Testimonials and endorsements
People, not process and tools, are the key ingredient in making change happen. Peter has vast experience in project leadership and has used it to create a useful read that can help project managers get the best out of their interactions with those they work with.
In the world of project assurance we look at two things to gain confidence that projects will be successful: processes and people. There is ample guidance for the processes bit but until recently precious little about the people. This book is a significant contribution to a limited genre of literature that aims to help people develop their knowledge, skills and behaviours to increase the chances of project success’
Soft skills are the difference that makes the difference in leadership of change. Getting change to work well is really all about people. Peter tirelessly promotes this in project management, both through Alchemy, and more specifically in this book, which is a major contribution to the discipline.
For anyone who believes that people skills are important in the delivery of projects then this book is for you.

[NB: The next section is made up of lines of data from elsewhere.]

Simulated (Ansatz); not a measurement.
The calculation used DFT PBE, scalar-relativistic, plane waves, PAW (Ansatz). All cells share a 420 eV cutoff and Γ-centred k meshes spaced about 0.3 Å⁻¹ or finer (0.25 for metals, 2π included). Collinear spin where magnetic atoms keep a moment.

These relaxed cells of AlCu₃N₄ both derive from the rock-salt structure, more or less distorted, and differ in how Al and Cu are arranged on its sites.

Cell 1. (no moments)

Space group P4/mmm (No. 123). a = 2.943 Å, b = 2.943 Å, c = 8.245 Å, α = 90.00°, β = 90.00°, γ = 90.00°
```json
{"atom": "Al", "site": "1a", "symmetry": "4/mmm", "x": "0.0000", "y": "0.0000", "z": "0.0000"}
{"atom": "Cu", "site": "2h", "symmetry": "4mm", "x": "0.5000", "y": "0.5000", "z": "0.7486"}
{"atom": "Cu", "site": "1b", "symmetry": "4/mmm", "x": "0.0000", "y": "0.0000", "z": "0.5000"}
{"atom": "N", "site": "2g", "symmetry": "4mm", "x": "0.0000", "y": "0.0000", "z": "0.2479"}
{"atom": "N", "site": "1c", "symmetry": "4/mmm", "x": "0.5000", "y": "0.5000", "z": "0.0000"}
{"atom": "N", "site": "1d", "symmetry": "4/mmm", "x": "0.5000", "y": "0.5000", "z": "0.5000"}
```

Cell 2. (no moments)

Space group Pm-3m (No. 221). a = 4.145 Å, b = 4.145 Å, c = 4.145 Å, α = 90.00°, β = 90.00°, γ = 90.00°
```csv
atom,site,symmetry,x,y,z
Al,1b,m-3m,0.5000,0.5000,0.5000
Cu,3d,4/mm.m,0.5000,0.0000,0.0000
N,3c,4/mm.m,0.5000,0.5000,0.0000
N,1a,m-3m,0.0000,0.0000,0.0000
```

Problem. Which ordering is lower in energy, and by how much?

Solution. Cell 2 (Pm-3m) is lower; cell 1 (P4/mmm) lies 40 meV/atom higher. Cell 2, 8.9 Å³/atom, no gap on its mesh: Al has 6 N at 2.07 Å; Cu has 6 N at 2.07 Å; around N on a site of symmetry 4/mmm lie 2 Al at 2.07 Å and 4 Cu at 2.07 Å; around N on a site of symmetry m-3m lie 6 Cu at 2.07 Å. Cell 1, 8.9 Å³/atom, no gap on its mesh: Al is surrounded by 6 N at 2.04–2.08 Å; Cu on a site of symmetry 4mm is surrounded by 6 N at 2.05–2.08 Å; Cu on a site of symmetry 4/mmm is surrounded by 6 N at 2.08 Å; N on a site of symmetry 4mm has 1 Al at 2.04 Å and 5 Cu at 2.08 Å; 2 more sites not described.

Project failures, whether in terms of delivery or benefits realisation, continue to grab the headlines and there is a widely held perception that the project management profession does not learn from its mistakes. Methodologies and processes are clearly part of the answer, but we also need to address the people dimension of project and programme management, and this means looking beyond traditional approaches premised on the rational economic man paradigm of incentives and sanctions. Let’s be clear, there is nothing wrong with such approaches, apart from the fact they don’t work! They may be necessary, but are rarely sufficient – the difference that makes the difference is to apply approaches that engage people in terms that tap into their creativity and desire to contribute to a worthwhile cause. This is where NLP, and this book in particular, is key. Read it, apply it and not only will it make you a more effective project manager, it will also ensure the projects you are engaged in are more successful.
International Project Management constitutes a complex world within which there are uncertainties and diverse stakeholder challenges. Peter’s book is not only informative but, through consideration of NLP tools and techniques, provides us with a deeper insight and much needed guidance in developing flexible solutions to complexities found in managing international projects effectively. I look forward to him talking to our students about it’
Consistent feedback when we released early drafts of PRINCE2 was the need to describe those vital behavioural competences (or soft skills) that project managers require for successful project delivery. But it is not the remit of PRINCE2 to describe such skills as PRINCE2 is just a method, so we took the approach of sign-posting the additional competences that those involved in projects require. At last there is now a book that describes those skills, and more importantly in a way that puts them in context of project management. This book provides practical and easy to follow guidance on how to apply NLP techniques to a Project Manager’s every day work. I recommend every Project Manager reads this book (in addition to PRINCE2!)
(Project) Management is a combination of toolset and mindset. Currently the PM toolset box is overflowing and cluttered. It needs a good cleanout. On the other hand the PM mindset box is alarmingly empty except for some snake oil. The way ahead is a combination of mindset and toolset and we’ve done toolset to death. The articulation of an idea which works elsewhere and needed explaining in our language is therefore to be welcomed with open arms (and minds).
To be effective, project managers must learn the language of the boardroom. Peter and this book will help you to do that.
Method and process are important in project management, but knowing how to use them is even more so. Most project managers can increase their effectiveness most by developing their soft skills, recognising that finesse can be more effective than brute force. Once developed, they will find that their skills are much more transferable across not only project types, but whole industry sectors. This book showing the application of tools like NLP to develop competences will help you on that journey and will certainly whet your appetite for more. Peter’s lively style is compelling and benefits from his imaginative use of appropriate quotations and personal anecdotes. For me this book throws light on a major component of our journey towards greater professionalism in project management.